"The choices we make change
the story of our life." ©
Wednesday, August 23, 2006
August 23, 2006
Guest Blogger: Charles Gibson
Mr. Shobe was the teacher for my Current Events class my sophomore year in high school. He was in his fifties with shorter hair (his name wasn't Chuck though, I don't think), and a product of the depression/WWII generation. He was no nonsense and very straightforward. I can't remember what this assignment had to do with current events, but he wanted us to write down a profession that we thought was dishonorable. In my view, as a 16 year-old, that was a garbage collector. All the stink and mess, how yucky to deal with all that stuff. I wrote down garbage collector expecting him to agree with me. What honor was there in dealing with trash?
Mr. Shobe, to say the least, took issue with my choice. He didn't say "I understand why you feel that way" or " let's look at this from a different perspective." He simply wrote on my paper that I was wrong. That being a garbage collector (meaning someone that drives a garbage truck and picks up the trash, not a dumpster diver) is honorable because civilized society cannot function without the removal of the garbage it generates.
I was a little bit shocked that day, because I wasn't used to being confronted directly, even if only on paper. I think Mr. Shobe wanted something like drug dealer or mafia kingpin, someone who harmed society. I remember little else about that class, but that confrontation was burned into my soul, and the Lord has reminded me of it many times since. There is honor in hard work and honor in cleaning up messes. Not just cleaning up physical messes but beliefs and thoughts that are garbage and lies as well.

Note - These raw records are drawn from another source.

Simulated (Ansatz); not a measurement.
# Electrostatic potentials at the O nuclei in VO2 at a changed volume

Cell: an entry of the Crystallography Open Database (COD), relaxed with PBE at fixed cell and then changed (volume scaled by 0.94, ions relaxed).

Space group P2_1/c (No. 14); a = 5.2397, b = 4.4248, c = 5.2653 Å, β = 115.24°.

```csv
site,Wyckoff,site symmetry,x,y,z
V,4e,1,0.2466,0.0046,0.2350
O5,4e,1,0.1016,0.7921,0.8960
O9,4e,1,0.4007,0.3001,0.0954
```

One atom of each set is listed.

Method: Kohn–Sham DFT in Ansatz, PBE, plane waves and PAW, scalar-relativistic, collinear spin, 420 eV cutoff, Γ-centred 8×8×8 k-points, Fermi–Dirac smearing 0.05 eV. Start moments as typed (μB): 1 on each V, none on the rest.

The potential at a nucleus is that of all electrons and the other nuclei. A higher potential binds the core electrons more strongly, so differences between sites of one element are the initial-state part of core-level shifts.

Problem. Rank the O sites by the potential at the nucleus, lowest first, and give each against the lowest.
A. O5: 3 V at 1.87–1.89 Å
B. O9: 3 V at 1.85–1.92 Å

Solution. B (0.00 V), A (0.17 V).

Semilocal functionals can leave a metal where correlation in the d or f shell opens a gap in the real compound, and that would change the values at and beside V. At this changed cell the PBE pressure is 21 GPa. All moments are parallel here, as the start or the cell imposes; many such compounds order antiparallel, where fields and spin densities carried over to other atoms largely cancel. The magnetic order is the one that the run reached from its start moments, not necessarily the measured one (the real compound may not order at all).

I believe that much of the work of us becoming like Christ is about taking every thought captive to the obedience of Christ (II Cor. 10:5) and not conforming to this world but being transformed by the renewing of our minds (Rom. 12:2).
As I wrote yesterday, I became a Christian when I was 16. It was during the first semester of my sophomore year. It was exciting for about two months. The most immediate change was an instant desire to start going to church every week. I had mostly hated going to church before that. I think it was God's grace that I was not saved until I had my driver's license and could drive myself to church. My family was very sporadic with church attendance, and my growth may have been snuffed out before it started. I went every Sunday, even if the rest of my family was still in bed.
As soon I hit the second semester of my sophomore year, the Lord started to confront my sense of protectiveness and the smug, quiet arrogance that had grown around it. I believed I could pretty much look out for myself. I thought I had life figured out more then the rest of my family, at least spiritually.
Then on January 28, 1986, the space shuttle Challenger exploded. My experience of that event, watching it on TV while working on a geometry assignment in the high school library, was the subject of my first God Allows U-Turns story, published, as I said before, in the American Moments volume.
The explosion was a shock to the nation and to me personally. Here's some of what I wrote (in blue):
"It blew up! The Challenger blew up!"
I was in my high school library when the librarian shouted her announcement. I had been engrossed in a geometry assignment. I liked geometry because it made sense to me. I could apply theorems and corollaries to arrive at a final answer--definite proof. Proof that the world made sense, that I could bring order to my existence.
When the Challenger exploded, I was a new Christian. I knew where I would go when I died, that I would spend eternity with God, but I wasn't sure about much else. Many of my illusions about security in life were shattered in an instant. If one of the most sophisticated machines ever built could erupt into a ball of fire and smoke, then what about my weak attempts to figure out this life? What guarantees exist short of heaven?
When I walked into my geometry class, I quickly saw I was the only one who saw the explosion on TV and knew that all the astronauts had died. I had a choice to make. I could have stayed anonymously quiet, like I had in the past, or just say what I knew. I told the whole class what I had just seen. Out of that event, I had the chance over the rest of the semester to form some friendships and talk about my new faith in Christ. It started with the fact that I rejected the lie that I had nothing to offer and chose to do something different. It was the beginning of allowing God to be my protection.